Question 4, Exercise 2.1

Solutions of Question 4 of Exercise 2.1 of Unit 02: Matrices and Determinants. This is unit of Model Textbook of Mathematics for Class XI published by National Book Foundation (NBF) as Federal Textbook Board, Islamabad, Pakistan.

Find the transpose of the following matrix and identify which one is symmetric and which is skew-symmetric. $$ A=\left[\begin{array}{ccc} 2 & 0 \\ \sqrt{5} & 6 \\ 1 & 9 \end{array}\right]$$

Solution.

$$ A^t=\begin{bmatrix} 2 & \sqrt{5} & 1 \\ 0 & 6 & 9 \end{bmatrix}$$

Find the transpose of the following matrix and identify which one is symmetric and which is skew-symmetric. $$B=\left[\begin{array}{cccc} 1 & 6 & 2 & 0 \end{array}\right] $$

Solution. $$B^t=\left[\begin{array}{c} 1 \\ 6 \\ 2 \\ 0 \end{array}\right] $$

Find the transpose of the following matrix and identify which one is symmetric and which is skew-symmetric. $$C=\left[\begin{array}{ll} 2 & 6 \\ 9 & 2 \end{array}\right]$$

Solution.

$$C^t=\left[\begin{array}{ll} 2 & 9 \\ 6 & 2 \end{array}\right]$$

Find the transpose of the following matrix and identify which one is symmetric and which is skew-symmetric. $$D=\left[\begin{array}{ccc} 0 & 1 & 9 \\ -1 & 0 & 5 \\ -9 & -5 & 0 \end{array}\right] $$

Solution.

$$D^t=\left[\begin{array}{ccc} 0 & -1 & -9 \\ 1 & 0 & -5 \\ 9 & 5 & 0 \end{array}\right] $$

Since $D^t=-D$, therefore $D$ is skew-symmetric.

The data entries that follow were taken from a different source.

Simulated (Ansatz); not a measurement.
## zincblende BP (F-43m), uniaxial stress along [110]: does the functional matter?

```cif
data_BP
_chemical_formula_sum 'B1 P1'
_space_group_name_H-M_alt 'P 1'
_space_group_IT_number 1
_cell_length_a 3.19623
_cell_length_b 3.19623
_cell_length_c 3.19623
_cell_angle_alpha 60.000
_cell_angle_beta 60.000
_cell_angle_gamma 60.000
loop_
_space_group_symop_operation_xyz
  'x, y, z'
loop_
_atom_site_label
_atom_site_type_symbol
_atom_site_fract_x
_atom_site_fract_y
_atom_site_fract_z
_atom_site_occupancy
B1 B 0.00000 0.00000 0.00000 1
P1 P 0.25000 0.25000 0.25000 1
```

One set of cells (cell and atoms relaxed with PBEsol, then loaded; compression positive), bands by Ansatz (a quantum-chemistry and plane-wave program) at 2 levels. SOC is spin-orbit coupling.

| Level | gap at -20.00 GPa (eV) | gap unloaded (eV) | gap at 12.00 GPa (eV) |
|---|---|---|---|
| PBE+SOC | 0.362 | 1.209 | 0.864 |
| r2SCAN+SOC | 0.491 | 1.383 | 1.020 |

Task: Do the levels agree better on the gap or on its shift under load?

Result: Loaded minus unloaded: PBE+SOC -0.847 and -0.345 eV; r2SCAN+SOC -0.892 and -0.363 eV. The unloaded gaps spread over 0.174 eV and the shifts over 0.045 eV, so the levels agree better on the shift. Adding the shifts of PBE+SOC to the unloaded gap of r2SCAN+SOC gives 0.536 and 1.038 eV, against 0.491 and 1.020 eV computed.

Find the transpose of the following matrix and identify which one is symmetric and which is skew-symmetric. $$E=\left[\begin{array}{ccc} 3 & -6 & 9 \\ -6 & 2 & 0 \\ 9 & 0 & 0 \end{array}\right] $$

Solution.

$$E^t=\left[\begin{array}{ccc} 3 & -6 & 9 \\ -6 & 2 & 0 \\ 9 & 0 & 0 \end{array}\right] $$

Since $E^t=E$, therefore $E$ is symmetric.

Find the transpose of the following matrix and identify which one is symmetric and which is skew-symmetric. $$F=\left[\begin{array}{ccc} 9 & 0 & 1 \\ 0 & 6 & 3 \\ 0 & 0 & 1 \end{array}\right]$$

Solution.

$$F^t=\left[\begin{array}{ccc} 9 & 0 & 0 \\ 0 & 6 & 0 \\ 1 & 3 & 1 \end{array}\right]$$